Many Americans will celebrate their Independence Day with games, sports, guns bells, guns and fireworks to celebrate freedom in every aspect of their life: freedom of expression, freedom of movement, freedom of thinking and so on.  The Declaration drafted by Thomas Jefferson points to three fundamental principles “life, liberty and the pursuit of happiness” as indisputable rights shared by all people equally. Although freedom is deemed a prevailing value in modern America, the following facts concerning US labour contradict this notion:

Slavery Challenges America

50,000 people work in forced labour conditions in the US and an additional 17,500 are being trafficked every year, according to Justice Department statistics. These terrifying numbers mean that more human beings are being enslaved yearly than during legal slavery in America’s dark history.     

Domestic slaves are the most hard to discover; this kind of slavery can be happening next door to you and it could be difficult to realise it. Recently, patterns of domestic slavery were found in supposedly ‘decent’ households, often in expatriate enclaves. In those cases, only the intervention of conscientious citizens could break the slaves’ chains.

Workplace Gender Discrimination Levels are High (for an Otherwise Liberal State)

The principles of Declaration stipulate that all men and women as well as races are treated equally. Ironically though, during fiscal year 2012 99,412 workplace discrimination charges were reported in the private sector. Gender inequalities in the US workplace amounted to 29.5% (27,687 charges) last year while race discrimination totaled 35.3% (33,068 charges).   

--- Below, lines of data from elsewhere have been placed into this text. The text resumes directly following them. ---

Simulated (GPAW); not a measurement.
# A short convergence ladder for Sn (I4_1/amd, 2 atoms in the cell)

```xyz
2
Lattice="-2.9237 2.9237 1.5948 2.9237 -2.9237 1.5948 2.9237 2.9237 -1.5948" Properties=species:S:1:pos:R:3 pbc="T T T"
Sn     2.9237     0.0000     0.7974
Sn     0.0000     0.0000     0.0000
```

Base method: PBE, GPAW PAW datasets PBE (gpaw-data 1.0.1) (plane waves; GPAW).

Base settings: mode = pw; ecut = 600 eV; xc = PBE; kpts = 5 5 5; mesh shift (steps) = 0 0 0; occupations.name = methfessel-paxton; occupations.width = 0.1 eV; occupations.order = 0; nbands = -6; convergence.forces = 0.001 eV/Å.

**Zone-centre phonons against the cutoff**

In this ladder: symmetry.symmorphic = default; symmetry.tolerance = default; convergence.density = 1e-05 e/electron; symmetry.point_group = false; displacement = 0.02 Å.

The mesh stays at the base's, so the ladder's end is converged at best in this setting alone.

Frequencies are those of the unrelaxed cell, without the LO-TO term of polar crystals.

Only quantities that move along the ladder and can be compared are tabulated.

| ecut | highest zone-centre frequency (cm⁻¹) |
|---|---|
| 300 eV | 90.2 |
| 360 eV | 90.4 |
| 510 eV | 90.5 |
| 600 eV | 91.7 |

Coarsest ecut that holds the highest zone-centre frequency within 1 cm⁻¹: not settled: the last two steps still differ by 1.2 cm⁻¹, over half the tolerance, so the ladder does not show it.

Immigrant Workers Fear of Filing Charges Over Unfair Treatment

According to a report by Human Rights Watch the “immigrant workers are often afraid to come forward to file unfair labour practice charges or to appear as witnesses in unfair labor practice proceedings because they fear their immigration status will be challenged”. Feeling vulnerable because of their immigration status, they are reluctant to fully exercise their rights. The report adds that “workers who persist in exercising the right to freedom of association are often victimized by the employer moving from threat to action: calling the INS to have them deported, even though such an act is an unfair labor practice under the NLRA”.

Finally, only the fact that even a small fraction of people do not entirely enjoy their freedom and basic labour rights in the country which nurtured liberty and equality, says a lot.  It urgently calls for more work to be done in eradicating contemporary forms of human inequality, labour tyranny and oppression. Celebrating the Independence Day of America would have more meaning today if all US employers made use of the Declaration’s principles to constructively promote workers’ rights and interests as well as working conditions and social benefits through collective bargaining and social dialogue.